Supreme Court to Take Up Second Amendment This Week
Monday, March 17th, 2008
PITTSBURGH-David Harris, University of Pittsburgh professor of law and a leading national authority on racial profiling, calls the Second Amendment case on whether the District of Columbia can ban handguns that is to be argued before the U.S. Supreme Court tomorrow “one of the blockbuster cases of the term.” Harris says this is the first time the Supreme Court will talk about the Second Amendment “right to bear arms” since the 1930s.
According to Harris, the court must decide whether the Second Amendment espouses a collective or an individual right. He says that among the possible outcomes is a decision by the court that the amendment is completely individual, which could throw out all gun regulation; or, on the other hand, the court could rule that the amendment is collective, allowing states and the federal government to regulate guns as much as they wish.

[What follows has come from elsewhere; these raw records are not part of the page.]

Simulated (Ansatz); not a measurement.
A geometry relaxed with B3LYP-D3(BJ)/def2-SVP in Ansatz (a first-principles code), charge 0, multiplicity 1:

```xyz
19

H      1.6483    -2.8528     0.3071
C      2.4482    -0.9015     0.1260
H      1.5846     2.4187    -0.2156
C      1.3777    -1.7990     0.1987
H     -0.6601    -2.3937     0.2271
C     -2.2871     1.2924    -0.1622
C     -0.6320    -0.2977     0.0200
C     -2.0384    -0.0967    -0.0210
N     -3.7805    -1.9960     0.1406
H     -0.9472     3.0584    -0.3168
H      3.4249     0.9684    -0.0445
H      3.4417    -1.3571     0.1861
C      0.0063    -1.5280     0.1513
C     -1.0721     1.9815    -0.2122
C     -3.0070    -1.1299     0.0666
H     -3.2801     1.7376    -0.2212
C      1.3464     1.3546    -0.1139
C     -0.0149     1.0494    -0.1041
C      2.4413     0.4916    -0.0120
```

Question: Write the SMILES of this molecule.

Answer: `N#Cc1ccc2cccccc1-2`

Another interesting wrinkle, says Harris, is the split in the Bush Administration over the case. The solicitor general, Paul D. Clement, who speaks for the administration before the Supreme Court, thinks the case should be sent back to the U.S. Court of Appeals for the D.C. Circuit, while Vice President Dick Cheney feels the Court of Appeals made the right decision.
In the end, Harris believes the Supreme Court will take a middle position and say that “the right to bear arms is an individual right, but some amount of reasonable regulation by the states and federal government is allowed.”
There is no doubt that this is going to be a landmark case and I am very interested to see how the justices split on this, if at all. I personally believe that if you really sit back and look at the entire picture it’s absurd to believe that an Originalist view of the Second Amendment does not guarantee that firearm ownership is an individual right. Everyone owned a gun in colonial days and we had the British at our front door ready to break the thing down and charge in with guns a blazing. If the justices are truly interprating the Constitution as the Founders intended then it should be a 9 to 0 ruling in favor of an individual right to bear arms. Of course, I realize that will not be the case. Ideology rather than Constitutional law has taken precedent in many of the court’s cases over the past several years.
Something that Harris does not mention in his piece is the belief espoused by some that the Second Amendment prohibits the Federal government from enacting firearm restrictive legislation, but that it does not apply to the states or local governments. In other words, the United States Senate can’t ban firearms on the whole country, but the State of New York could within its borders if it so decided. I have always been of the understanding that the U.S. Constitution trumps any State Constitution or local ordinance, but perhaps not. The Supreme Court could rule in some variation of this idea, particularly when you take into consideration that Washington D.C. is not a state, but a district of the Federal government and may theoretically exist outside the boundaries of restrictions placed on the Feds by the U.S. Constitution.
In any case, I do believe that Harris’s conclusion is likely to be the outcome, that the Second Amendment protects an individual right, but common sense restrictions may be applied in some manner by the Federal government or states or both. Should that be the case, does that really solve the issue at hand? What is considered to be a reasonable restriction? Currently in D.C. a shot gun may be kept in the house but it has to be unloaded and fixed with a trigger lock (rendering it completely useless in an emergency). I don’t consider this a reasonable restriction, so if Harris is correct, we will still be asking ourselves what is to become of the D.C. gun ban at the end of this week?